Buttermilk White Bread

First published in 1973, Beard on Bread by James A. Beard is a classic that got many of us of a certain age interested in the art of baking bread. The fact that the book was still in print in 2008 when I bought my 1995 paperback edition attests to its popularity. It does, however, share a major shortcoming with nearly every other American cookbook: all the measurements are by volume in Imperial units. This makes the recipes needlessly difficult to reproduce accurately and almost impossible to scale successfully.  So, I have taken to adapting—reverse engineering, if you will—my favorite recipes from this book into baker’s percentages and gravimetric metric units. You need not become completely fluent in the metric system to use these recipes; just buy a digital scale that reads in metric units. In fact, you can even buy a baker’s scale that lets you work directly from baker’s percentages.

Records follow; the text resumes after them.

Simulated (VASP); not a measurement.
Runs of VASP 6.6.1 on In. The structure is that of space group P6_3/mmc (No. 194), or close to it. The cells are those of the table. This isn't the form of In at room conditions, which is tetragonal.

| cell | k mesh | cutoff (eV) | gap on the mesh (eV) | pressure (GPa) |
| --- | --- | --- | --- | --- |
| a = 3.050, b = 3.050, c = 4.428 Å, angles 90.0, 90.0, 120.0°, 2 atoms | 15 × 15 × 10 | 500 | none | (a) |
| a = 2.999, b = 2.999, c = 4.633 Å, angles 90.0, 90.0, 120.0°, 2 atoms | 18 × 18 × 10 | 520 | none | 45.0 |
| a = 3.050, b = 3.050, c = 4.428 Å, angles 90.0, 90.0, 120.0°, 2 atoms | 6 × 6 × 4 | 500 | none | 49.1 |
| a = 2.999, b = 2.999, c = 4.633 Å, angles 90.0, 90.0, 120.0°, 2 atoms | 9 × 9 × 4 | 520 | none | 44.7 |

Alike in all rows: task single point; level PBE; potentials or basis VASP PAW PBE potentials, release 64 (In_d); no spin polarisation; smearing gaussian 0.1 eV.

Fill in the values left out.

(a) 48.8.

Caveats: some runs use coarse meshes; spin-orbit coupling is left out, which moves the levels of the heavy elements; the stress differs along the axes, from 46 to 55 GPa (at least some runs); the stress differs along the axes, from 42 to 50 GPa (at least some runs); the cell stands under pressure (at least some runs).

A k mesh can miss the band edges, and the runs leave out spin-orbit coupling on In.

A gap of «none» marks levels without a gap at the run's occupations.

The first step in converting the recipe is to change the volumetric units to metric weights.

 

Ingredient

Recipe amount

Metric weight

Active dry yeast

2 packages

14 grams

Granulated sugar

1 Tablespoon

12 grams

Warm water

½ cup

113 grams

Unbleached bread flour

4 cups

508 grams

Salt*

1 Tablespoon

17 grams

Unsalted butter

3 Tablespoons

42 grams

Buttermilk

1 to 1½ cups

240 to 360 grams

* assumes table salt, kosher salt has a somewhat different density.

 

Now one can calculate the baker’s percentages of the ingredients. I chose to use the lower amount of buttermilk which results in a hydration ratio of 69%, which is about right for this sort of bread. Also, I converted the buttermilk to equivalent amounts of water and dry buttermilk powder. I rearranged the order of the ingredients to make the baker’s percentages clearer.

 

Ingredient

Metric weight

Percentage

Unbleached bread flour

508 grams

100%

Warm water

353 grams

69%

Buttermilk powder

30 grams

6%

Granulated sugar

12 grams

2.3%

Active dry yeast

14 grams

2.7%

Salt

17 grams

3.3%

Unsalted butter

42 grams

8%

 

Since I want to scale up the recipe, I need to calculate the total percentages. They come to 191.3%. To make four 500-gram loaves, then, I need 1045 grams of flour (2000g/1.913). The baker’s percentages let me easily calculate the needed weight of each of the remaining ingredients. And I rearranged the ingredients again, this time into the order they are used. Note my usual caveat: the Imperial units are roughly equivalent to the metric ones but the two are not interchangeable.

Ingredients

 

Water

721 grams

3¼ cups

Granulated sugar

24 grams

2 Tablespoons

Dry yeast

28 grams

4 packages

Unsalted butter, melted

84 grams

5½ Tablespoons

Unbleached bread flour

1045 grams

8 cups

Buttermilk powder

63 grams

½ cup

Salt

34 grams

1¾ Tablespoons

Method

Weight the first four ingredients into the bowl of a heavy-duty stand mixer and stir to combine. Add the dry ingredients and knead with the dough hook for about 10 minutes on the recommended power setting. Turn the dough out onto a floured surface—it will be rather sticky—and with floured hands form into a ball.  

Pour enough oil into a large earthenware or glass bowl to just cover the bottom. Add the dough and roll it around so that it is evenly coated with the oil. Cover loosely with a piece of plastic wrap set directly on the dough and cover the bowl with a kitchen towel. Set aside to proof until doubled in size, about one to one and a half hours depending on the temperature.

At the end of proofing, punch down the dough and divide it into four equal parts. Form the loaves and place them in lightly-oiled pans. Cover with a towel and allow to rise again until the dough is just above the sides of the pan.

Bake in a preheated 190°C (375°F) for about 40 minutes. (I use the convect pastry setting on my convection oven). The best way to determine doneness is with a thermometer; the center of the loaf should be between 95°C (200°F) and 100°C (212°F).